I'd like to know if is possible to make a full, bootable, and restorable image of an entire Yosemite installed system, (that is, with all installed apps and settings) without using a commercial software like Carbon Copy Cloner (which is no longer free, indeed).

I found those threads: Creating a OS backup image for an easy restore on a new system and How do I make a bootable USB flash drive a Mac?

but both seem to propose recipes to create a bootable OS X thumb drive along with a set of basic tools, while I require a method to perform a full image of my installation.

Thanks a lot.

  • I presume u can create a bootable drive with a clean .dmg and rsync the difference. No guarantees, but I don't see how it would not work. Commented May 24, 2015 at 15:03
  • Sorry but I'm a mac newcomer. Let me ask for details: you are suggesting to create a .dmg image of the installed system with disk utility. Ok, I'll google to see how to do it. But once that image is created, how can I make it bootable, and how can I restore it? Also, what do you mean about rsync-ing the differences? Thanks.
    – MadHatter
    Commented May 24, 2015 at 15:08
  • DL yosemite from App Store, install it onto a flash drive. Now u have a pristine and operational system. rsync is a command-line copy&paste. It can spot the difference between you current os and the new os, and override the new os with files from current os, thus creating an identical copy of the current os with correct file permission etc. Commented May 24, 2015 at 15:14
  • This way u can not only create a copy of current os at one point in time, u can also keep the flash drive up 2 date by adding and subtracting files Commented May 24, 2015 at 15:18
  • This is very interesting, and I'm digging into the rsync man page. But what about the other method, imaging with the Disk Utility? Thanks.
    – MadHatter
    Commented May 24, 2015 at 16:11

1 Answer 1


I think this is what you are meaning.

In terminal type in sudo dd if="/dev/disk0" of="/volumes/<volume>/image.img"
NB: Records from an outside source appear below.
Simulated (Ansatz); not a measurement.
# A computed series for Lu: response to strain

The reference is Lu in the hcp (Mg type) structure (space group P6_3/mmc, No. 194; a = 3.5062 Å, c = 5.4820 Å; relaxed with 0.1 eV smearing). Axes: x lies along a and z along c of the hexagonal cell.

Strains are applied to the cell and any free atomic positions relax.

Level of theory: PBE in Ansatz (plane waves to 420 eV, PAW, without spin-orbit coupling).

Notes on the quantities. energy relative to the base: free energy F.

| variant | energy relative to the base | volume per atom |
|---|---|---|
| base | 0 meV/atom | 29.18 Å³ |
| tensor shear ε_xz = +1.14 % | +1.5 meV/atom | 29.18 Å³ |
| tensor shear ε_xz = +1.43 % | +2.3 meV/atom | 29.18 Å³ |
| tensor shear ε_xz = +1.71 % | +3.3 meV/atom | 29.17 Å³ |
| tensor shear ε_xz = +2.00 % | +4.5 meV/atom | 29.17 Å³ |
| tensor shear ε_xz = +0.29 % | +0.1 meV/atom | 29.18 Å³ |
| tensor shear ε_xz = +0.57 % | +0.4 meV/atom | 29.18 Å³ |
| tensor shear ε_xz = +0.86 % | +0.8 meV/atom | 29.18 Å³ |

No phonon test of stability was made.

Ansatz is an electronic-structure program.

Entering this command wrong could render your computer useless.


disk0 is the hard drive of your Mac and <volume> is the name of your external drive and image.img is the name of the file you will create

To restore go to internet recovery and swap the if and of arguments.

This will also backup any partitions you have on your computer. This means if you have boot camp setup it will also backup and restore windows too. Bonus!

I am not responsible for any damage that you cause to your system when entering in this command. Research the use of the dd command if you are not sure how this works before proceeding.

  • I would not recommend this approach; if the target volume is smaller than the source, you wind up with unusable space; if the target is smaller, it won't restore properly. Also, the image will include all blank space (and fragmented files, etc) from the source. I'd strongly recommend using the Apple tools (see @Redarm's comment) or DeployStudio instead. Commented May 24, 2015 at 21:28
  • While I don't think I'll go with the infamous dd (too dangerous), nonetheless I'd like to know how restore an image created with dd. Thanks.
    – MadHatter
    Commented May 25, 2015 at 0:03
  • @MadHatter To restore just swap the if and of.
    – iProgram
    Commented May 25, 2015 at 8:11
  • 1
    While I prefer to not accept this answer, I invite all of you to upvote it: it's useful information.
    – MadHatter
    Commented May 26, 2015 at 14:37
  • 1
    Got it :-) I don't blame you, just your method has some potential downsides expecially for unix newcomers. Nonetheless, as I said, useful to know! Thanks.